Content note: The novel contains graphic death scenes and deals with suicide extensively. This review also discusses suicide and death quite briefly.
Bingo square: Earth day: the novel deals with pollution and decay and environmental ruin
I was by way of being a movie buff for a while in the early 2000s (which is how I found Pajiba), and I watched Sofia Coppola’s 1999 adaptation of The Virgin Suicides then, and read the book afterwards. I think it was that way around–I remember being surprised at the visceral nature of the rot in the novel, which Coppola’s film, a dreamy and golden and somehow still dark and heart-rending masterpiece elides considerably (and understandably, considering the medium). We inhale chemical pollution and burning rubber from motor plants, we smell decay, we smell entrapment and emotional claustrophobia, we smell desire, which is not an ethereal scent in the novel, it’s animal. Eugenides’s novel is Gothic at heart, I think (and probably others have as well)–it harks back to the Old Gothic, the late eighteenth-century/early nineteenth-century novels about medieval girls confined in towers or dungeons in the middle of forests, forced to deny their selves and their desires, forced to sit in corners and tell their rosary beads, waiting for rescue or death.
But this is early 1970s Detroit (I think? I forget if Detroit is actually mentioned in the book or if I remember that from the film, despite the fact that I reread the book two days ago), this is a leafy suburb (although it gets progressively less leafy over the course of the novel as the trees that line the street are cut down due to a Dutch elm beetle infestation), and this is America. The five Lisbon girls are in high school; their family is Catholic, and their mother is doing her best to stamp out any potential sins of the flesh among her daughters. We don’t actually get to see what their family life is like from the inside–our narrator is a ‘we’ voice, a group of boys at school with the Lisbon sisters who watch them in classes and corridors and playing fields, and from across the street, and continue to watch them, in a way, after their deaths–the title of the novel is a spoiler, not a metaphor. The boys are obsessed with piecing together the girls’ lives through various artefacts and interviews, haunted by the thought that the sisters remain unknowable and unsaveable. I don’t want to say too much about the suicide elements of the novel but I do think that resisting metaphor, resisting turning the girls and their deaths–and perhaps anyone and their deaths–into symbol and thereby diminishing them, or accepting the illegibility of things that seem to be patterns, and indeed the illegibility of other people, are some things that Eugenides might be trying to evoke here? I don’t know. It’s stunningly written but it’s not at all an easy novel, on many levels–it’s brilliant and complex and treads a lot of very finely balanced fine lines–your mileage may well vary as to how successfully.

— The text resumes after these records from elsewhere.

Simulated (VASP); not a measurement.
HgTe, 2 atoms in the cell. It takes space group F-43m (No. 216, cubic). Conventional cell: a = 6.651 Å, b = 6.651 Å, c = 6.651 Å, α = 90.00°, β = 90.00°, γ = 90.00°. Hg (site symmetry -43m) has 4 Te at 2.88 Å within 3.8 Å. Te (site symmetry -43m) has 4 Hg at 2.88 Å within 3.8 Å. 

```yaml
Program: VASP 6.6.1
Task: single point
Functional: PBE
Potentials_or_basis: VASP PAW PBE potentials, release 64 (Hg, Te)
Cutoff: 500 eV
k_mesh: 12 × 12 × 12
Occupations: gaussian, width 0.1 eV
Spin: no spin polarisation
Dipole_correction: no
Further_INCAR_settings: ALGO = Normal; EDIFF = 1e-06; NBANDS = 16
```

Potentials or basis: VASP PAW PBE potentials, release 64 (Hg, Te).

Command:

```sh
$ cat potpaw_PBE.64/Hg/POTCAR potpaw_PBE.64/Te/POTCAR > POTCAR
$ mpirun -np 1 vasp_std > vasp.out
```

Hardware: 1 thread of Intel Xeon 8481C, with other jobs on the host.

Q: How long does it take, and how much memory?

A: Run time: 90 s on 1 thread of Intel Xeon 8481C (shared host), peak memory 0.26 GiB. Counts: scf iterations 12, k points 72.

One of the things that the ‘we’ narrator comments on is the temptation to link the girls’ deaths to their environment–not just their cramped and surveilled quarters within their home, but also the wider social and political context. This is the 1970s, the Vietnam war is happening, Mrs. Lisbon forces one of her daughters to burn her vinyl rock records, releasing acrid fumes into the air. Everything is poison, everything is decaying: all the parents in the suburb seem somehow at a loss, as if the world they are complicit in building is vastly disorienting.
“[T]hey said nothing, and our parents said nothing, so that we sensed how ancient they were, how accustomed to trauma, depressions, and wars. We realised that the version of the world they rendered for us was not the world they really believed in, and that for all their caretaking and bitching about crabgrass they didn’t give a damn about lawns.”
A lot of this resonates today, of course, perhaps even more than in 1993. I don’t have kids but I’m in my early forties and I’m really fucking tired and angry and anxious all the time, especially when I look at the young people and little ones in and around my life. But there aren’t easy single answers or resolutions to any of this–so I guess the next best thing–after voting and recycling and boycotting the worst-polluting corporations and maybe AI and trying to care about each other and ourselves–is to write about it? Art has to matter somehow, right, any act of creation in the face of the negation of death. It fucking has to.
Title quote from ‘Make it With You’ by Bread (1970), quoted in the novel.